Cycle dependency in plan

Hi @cdenneen,

The trick here is that the count and for_each arguments themselves create dependencies, and so the nodes in the graph are for the resource blocks themselves, not the dynamic instances you’re declaring using count.

Terraform needs to know when is the appropriate time to evaluate the count argument, so therefore it needs to build the dependency graph before it’s evaluated the count argument, and therefore the graph must be cycle-free regardless of what value count ends up having in the end.

I think @maxb’s idea of splitting into two configurations would be the most robust, since then you can ensure the cluster is up and running before trying to do anything with it.

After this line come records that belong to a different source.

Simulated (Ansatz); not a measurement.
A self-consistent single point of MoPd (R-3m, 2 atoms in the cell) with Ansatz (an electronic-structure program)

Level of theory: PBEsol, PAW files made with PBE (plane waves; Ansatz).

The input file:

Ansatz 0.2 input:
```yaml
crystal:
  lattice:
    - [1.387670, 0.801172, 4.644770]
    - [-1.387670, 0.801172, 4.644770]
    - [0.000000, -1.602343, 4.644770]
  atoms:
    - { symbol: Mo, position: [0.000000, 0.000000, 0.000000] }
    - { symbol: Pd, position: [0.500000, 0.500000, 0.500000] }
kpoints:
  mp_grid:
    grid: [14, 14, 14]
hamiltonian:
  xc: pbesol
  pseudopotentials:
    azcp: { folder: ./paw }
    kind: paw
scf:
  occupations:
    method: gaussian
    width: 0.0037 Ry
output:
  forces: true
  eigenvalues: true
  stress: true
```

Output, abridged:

I’m not familiar with this module so I’m not sure if there’s a more “surgical” option that would allow this to all be in one configuration. I think regardless of the dependencies of the data resource there is still the fundamental problem here that Terraform will need to configure the Kubernetes provider before asking it to create any plans, and some features of the Kubernetes provider require access to the server during planning in order to fetch dynamic schema, so they cannot possibly work before the cluster is running.

However, one general rule I’ll share – even though I’m not 100% sure if it will help in this case – is that a single Terraform configuration should typically not include both a resource block and a data block that refer to the same object. From what you’ve described it sounds like your call to the EKS module is indirectly declaring a resource "aws_eks_cluster" block, but you’re also using a data "aws_eks_cluster" block to access the same object, and in that situation you need to take a lot of care to describe the correct order to Terraform; treating the entire module as a dependency isn’t sufficient because (as @maxb pointed out) the module uses the Kubernetes provider itself and so there is no valid order of operations here.

I think this module has a somewhat tricky design in that it seems to expect the calling module to define a provider configuration that itself depends on the output of the module. If the module is written very carefully then that can work in principle because Terraform treats each individual input variable and output value as a separate dependency node, so a module author can carefully design a module to have essentially two independent dependency chains, but if you use module-level depends_on then you’d effectively break that because you force Terraform to treat everything in the module together as a dependency.

The “complete” example shows using the outputs of the module to configure the Kubernetes provider for other parts of the module to use, and so I think the author intended for this module to be one of those “two separate dependency chains” designs, which means that you will need to avoid doing anything which forces Terraform to treat the entire module together as a single dependency node. Perhaps you can adapt that example from the module’s repository to get a working solution within a single module.